My blind son got hit by a car when he was riding his new bike. He should have been paying attention.
Blind Jokes
What did the deaf, blind, mute, and paralyzed baby get for Christmas?
AIDS.
Three disabled guys (a blind man, an amputee, and a guy in a wheelchair) are flying back with the USA team from the Paralympic games in the Middle East when their plane crashes in the Sahara Desert. The three disabled guys (the only survivors) are now stranded and wait for someone to rescue them, but no one showed. They start to get real thirsty, so they decide to seek out water. The amputee leads the way, with the blind man pushing the guy in the wheelchair; and, eventually they find an oasis. The amputee leader goes into the water first, cools himself down, drinks a load of water, walks out the other side and lo and behold, he has a NEW LEG! He gets excited and encourages his friends to do the same.

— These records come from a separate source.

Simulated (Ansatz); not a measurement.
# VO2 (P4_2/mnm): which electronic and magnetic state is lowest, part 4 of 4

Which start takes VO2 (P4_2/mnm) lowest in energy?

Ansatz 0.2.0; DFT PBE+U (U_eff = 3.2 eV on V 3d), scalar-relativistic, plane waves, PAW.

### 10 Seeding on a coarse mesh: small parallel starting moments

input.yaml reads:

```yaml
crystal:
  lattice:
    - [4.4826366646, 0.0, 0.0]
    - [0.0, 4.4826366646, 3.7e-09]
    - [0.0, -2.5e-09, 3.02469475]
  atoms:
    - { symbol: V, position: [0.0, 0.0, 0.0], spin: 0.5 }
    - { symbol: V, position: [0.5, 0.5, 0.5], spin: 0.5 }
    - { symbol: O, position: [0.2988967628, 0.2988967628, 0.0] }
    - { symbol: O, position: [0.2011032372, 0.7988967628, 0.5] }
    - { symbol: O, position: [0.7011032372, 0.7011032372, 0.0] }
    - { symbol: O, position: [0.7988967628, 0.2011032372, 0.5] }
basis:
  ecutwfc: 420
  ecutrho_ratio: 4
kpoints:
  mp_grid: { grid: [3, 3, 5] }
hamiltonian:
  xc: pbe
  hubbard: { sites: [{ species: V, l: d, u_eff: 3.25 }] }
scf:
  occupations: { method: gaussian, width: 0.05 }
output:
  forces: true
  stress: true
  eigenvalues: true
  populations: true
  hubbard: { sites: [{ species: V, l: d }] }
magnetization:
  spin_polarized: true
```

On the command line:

The blind man offers to push the guy in the wheelchair, but he gets refused because the guy in the chair wants to be Mr. Independent and insists the blind man goes ahead first. So he goes into the water, cools himself down, drinks a load of water, walks out the other side and lo and behold, he can SEE! Now the guy in the wheelchair's getting really excited, starts pushing with all his might, goes into the water, cools himself down, drinks a load of water, and wheels out the other side. Lo and behold, NEW TIRES!!!
A blind woman tells her boyfriend that she’s seeing someone.
It’s either really terrible news or really great news.
Bird Box.
How does a blind person know when a skydive has finished?
The dog lead went slack.
What did a comedian say at a show full of blind people?
"What's up?"
There was a blind man in WWE, and the commentator said, "Watch out! Watch... Oh, he can’t see." After he was sued for national offense.
What did the blind man say on Christmas?
"I can feel your presents!"
I gave my blind friend a cheese grater for his birthday. Next week he told me it was the most violent book he ever read.
What did the mute man tell the blind man?
Nothing.
I don't know why my blind kid is crying, but I think it could be the tacks I put on the couch.
You gotta hand it to blind prostitutes.
A blind teenager who is bad at reading wants to go hunting, so he finds a hunting ground called s-ch-ool.
A blind person walks into a bar.
Because they can’t see where they are going.
A woman walks into a supermarket and sees a blind man swinging a dog around in the air. So, the woman walks up to him and asks, "What are you doing?" The man says, "Just having a look around."
Why did two red heads fall off the plane? Because they were so damn blind.
Me: Happy birthday! I got you a Rubix cube! Friend: I hate you. Me: Why? Friend: I'm color blind.
Katie Price's answer for everything is darkness.
She isn't a dull person, but playing eye spy with my little eye with Harvey is just way too easy.